Eventually.
Pack school lunches while you’re making dinner. Set up the breakfast things as soon as the supper dishes are finished. Get a coffee maker with a timer and set it to have a pot ready as you stumble out of the bedroom in the morning. It’s so much easier to do morning on auto-pilot if you’ve already set the stage.
Set up a bookshelf in the laundry area with a shelf for each kid. Clean laundry goes on their shelf for them to put away. This saves you from having to “deliver” and the kids know that if it’s not in their hamper, it’s on the shelf. (Or under their bed.)
Assign each child a different color (or type or height) of socks, towels and underpants. All white athletic socks look alike, and laundry markers work for a while but they won’t survive the bleaching process forever.
Set up a “drop zone” by the door. There should be a hook for each child’s backpack and a bin (we use 30-gallon plastic tubs) for each child’s shoes and athletic gear. Do whatever it takes to train the kids to “hang and drop” as soon as they come in the door because if they DO, they will be able to find it if they need it again. If they don’t . . . well, you know that last-minute “I can’t find my permission slip!” panic in the morning? Multiply that by a half-dozen.
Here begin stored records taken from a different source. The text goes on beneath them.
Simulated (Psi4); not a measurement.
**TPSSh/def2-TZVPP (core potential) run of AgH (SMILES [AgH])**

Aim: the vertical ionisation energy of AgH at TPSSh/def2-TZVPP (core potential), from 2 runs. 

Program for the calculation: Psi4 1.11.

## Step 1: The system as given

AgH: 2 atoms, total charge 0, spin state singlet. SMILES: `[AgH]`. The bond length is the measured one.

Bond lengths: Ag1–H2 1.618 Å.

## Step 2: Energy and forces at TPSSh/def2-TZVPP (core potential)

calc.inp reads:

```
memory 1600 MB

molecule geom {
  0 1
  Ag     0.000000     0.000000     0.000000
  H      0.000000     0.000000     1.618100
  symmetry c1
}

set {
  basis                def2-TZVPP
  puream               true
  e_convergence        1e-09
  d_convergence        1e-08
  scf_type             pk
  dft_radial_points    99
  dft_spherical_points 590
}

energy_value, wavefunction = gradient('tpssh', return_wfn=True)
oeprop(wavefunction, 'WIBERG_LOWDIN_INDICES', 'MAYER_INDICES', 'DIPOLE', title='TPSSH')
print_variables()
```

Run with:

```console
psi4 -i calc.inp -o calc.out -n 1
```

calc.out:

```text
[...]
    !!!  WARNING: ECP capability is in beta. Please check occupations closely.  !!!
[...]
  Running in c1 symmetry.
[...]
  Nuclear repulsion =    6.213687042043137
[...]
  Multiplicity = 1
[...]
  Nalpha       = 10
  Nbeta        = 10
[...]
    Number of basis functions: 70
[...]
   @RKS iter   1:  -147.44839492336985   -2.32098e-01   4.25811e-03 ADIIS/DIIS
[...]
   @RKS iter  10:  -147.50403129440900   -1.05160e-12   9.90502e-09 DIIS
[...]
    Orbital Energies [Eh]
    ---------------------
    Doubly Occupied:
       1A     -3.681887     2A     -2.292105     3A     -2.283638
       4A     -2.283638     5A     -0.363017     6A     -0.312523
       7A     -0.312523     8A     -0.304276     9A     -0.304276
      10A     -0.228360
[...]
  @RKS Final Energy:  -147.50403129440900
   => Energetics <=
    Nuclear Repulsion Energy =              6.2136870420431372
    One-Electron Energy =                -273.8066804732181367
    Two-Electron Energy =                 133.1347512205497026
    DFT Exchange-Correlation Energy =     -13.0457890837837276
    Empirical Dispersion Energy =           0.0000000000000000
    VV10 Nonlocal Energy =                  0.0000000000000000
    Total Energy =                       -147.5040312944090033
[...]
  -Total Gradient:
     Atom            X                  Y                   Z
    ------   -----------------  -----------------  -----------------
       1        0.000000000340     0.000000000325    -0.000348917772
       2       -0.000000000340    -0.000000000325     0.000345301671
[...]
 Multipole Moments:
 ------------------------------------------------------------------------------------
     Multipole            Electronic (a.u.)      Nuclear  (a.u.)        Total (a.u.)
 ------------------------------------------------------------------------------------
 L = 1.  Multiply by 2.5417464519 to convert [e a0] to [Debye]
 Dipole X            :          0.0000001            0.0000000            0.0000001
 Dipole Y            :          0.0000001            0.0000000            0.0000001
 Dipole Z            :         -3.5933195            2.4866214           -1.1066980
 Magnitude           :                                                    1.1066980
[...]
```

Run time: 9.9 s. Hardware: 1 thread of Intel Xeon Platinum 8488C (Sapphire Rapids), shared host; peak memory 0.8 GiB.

A kitchen timer is your best friend. Buy several. Use them to measure computer time, reading time, sit-in-the-corner time, and you-play-for-five-minutes, then-it’s-his-turn time. A child will argue with you. He will not argue with a dinging plastic tomato.
Get enough of those over-the-door hooks to hang one on the bathroom door for each child. Have them hang their towels on the hooks after each shower and reuse them for 2 days or a week (whatever your grime threshold is).
Establish the following Rule: If The Parents’ bedroom door is closed, you may knock on it if you are bleeding, or if you want to be. And for goodness’ sake, buy a lock.
Super Power Bonus: We gave our Middles the exclusive rights to Tattling. The Bigs were expected to set a good example and handle arguments on their own; the Littles were protected by virtue of being the youngest (and abused this privilege sometimes, sad to say). The poor Middles were stuck in the No-Man’s Land in the center, bullied from above and tormented from below, so THEY were allowed to Tattle. For everyone else it was a grave offense.